Mass. US Senate candidates make final voter pitch
BOSTON (AP) — Republican Gabriel Gomez and Democrat Edward Markey cranked up their get-out-the-vote efforts Monday, knocking on doors, calling voters and holding rallies across the state in the final hours before Massachusetts’ special election for the U.S. Senate on Tuesday.
The campaigns’ competing ground games are aimed at driving up each candidate’s vote totals in a contest where turnout is expected to be light, a contrast to the high-profile special election in the state three years ago.
Markey capped his final full day of campaigning with stops in Springfield, Worcester and Lawrence before participating in a rally in front of the YMCA in his home city of Malden, imploring a crowd of about 250 supporters not to let up in the final hours.
“We cannot stop,” said Markey, a longtime congressman who’s led in polls. “The Republicans are coming. We have to make sure we stop them from having a vote for (Senate GOP leader) Mitch McConnell as the next majority leader of the United States Senate.”
Gomez, a businessman, former Navy SEAL and political newcomer, focused his attention on southeastern Massachusetts.
“I’ve been in a lot harder situations — a lot longer odds,” Gomez told two dozen supporters gathered inside a Braintree bar Monday afternoon. “We’re going to make history tomorrow.”
Earlier in the day, Gomez greeted commuters at a Braintree public transit stop before heading to Plymouth, Hyannis and Brockton. He would finish up the day with an evening rally with former U.S. Senator Scott Brown at a restaurant in Quincy.
Brown drew parallels to his own race in 2010 saying polls that showed him trailing Democratic candidate Martha Coakley in the closing weeks of the campaign were proven wrong.

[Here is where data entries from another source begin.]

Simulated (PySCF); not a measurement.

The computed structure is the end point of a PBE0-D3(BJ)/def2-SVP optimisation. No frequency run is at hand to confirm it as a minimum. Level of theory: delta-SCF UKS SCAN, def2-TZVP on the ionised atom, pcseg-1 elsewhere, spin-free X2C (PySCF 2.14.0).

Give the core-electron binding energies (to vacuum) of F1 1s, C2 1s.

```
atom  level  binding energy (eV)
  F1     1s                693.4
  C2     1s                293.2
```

“Is the race over? Of course it’s not over,” Brown said. “If you want somebody who’s going to be in lock step and look at (Senate Majority Leader) Harry Reid and say ‘Mr. Leader, how do I vote, up or down?’ You send Ed Markey down there. He’ll do exactly as he’s told.”
Gomez said if elected he would instead be able to reach across the political aisle and fight against what he called “hyper-partisanship.”
“People have asked me throughout the campaign, ‘Why are you running?’” Gomez said. “I tell them it’s very, very simple. I want to serve.”
All indications pointed to what the state’s top elections official termed a “very weak” turnout at the polls, thanks in part to the timing of the election and a lack of deep interest.
“There just hasn’t been the intensity in this race,” said Massachusetts Secretary of State William Galvin, who projected that no more than 1.6 million of the state’s 4.3 million registered voters — about 37 percent — would participate in the contest.
By contrast, about 2.25 million voters cast ballots in the 2010 special election to succeed the late Sen. Edward Kennedy, which Brown won.
Galvin, a Democrat, said none of the political dynamics in that race appear to have taken shape this year.
“I’m not going to deliver a political analysis, but it’s obvious that some of the factors that were present in 2010 ... the national interest, the effects on the workings of the United States Senate, are simply not present this time,” said Galvin.
The date of the election, coming when many people are beginning summer vacation, also could be a factor in keeping turnout low, he said. Temperatures were expected to soar into the 90s in parts of the state Tuesday.
Both campaigns are keenly aware of the importance of turning out their voters.
“Some of the pollsters and the pundits would like to say, ‘Oh, it’s an easy victory, Ed’s got it won.’ We as Democrats know we cannot trust that,” Middlesex County Sheriff Peter Koutoujian said at a Markey campaign stop Sunday in Framingham. “We learned a couple of years ago the hard way that if we don’t do our job someone will take advantage.”
Gomez supporters are equally aware of the need to get their voters to the polls.
Turnout is particularly important given the low turnout predictions, said State Sen. Robert Hedlund, a Republican who introduced Gomez at the Braintree bar.
“You can in a sense ... have the power of really three votes for the people that are sitting this one out,” Hedlund said.
Gomez said voters are ready for a change.
“He’s, like, twice as old as you are,” Gomez said of the 66-year-old Markey while talking to an undecided voter, 18-year-old Vaughn Haynes, of Holbrook. Gomez is 47.
Haynes, who said he voted for President Barack Obama in the fall, later said he would likely vote for Gomez.
“He’s the only one I’ve met,” Haynes said.
Markey also urged his supporters to dig deep.
“There is no overconfidence in this entire operation,” said Markey, explaining that his campaign has called or rang the doorbells of 3 million prospective voters in the last four days.
Tuesday’s special election will fill the seat formerly held by John Kerry, who resigned from the Senate to become U.S. secretary of state.
Richard Heos, who is affiliated with the Twelve Visions Party, is also on the ballot.
Associated Press writer Steve Peoples contributed to this report.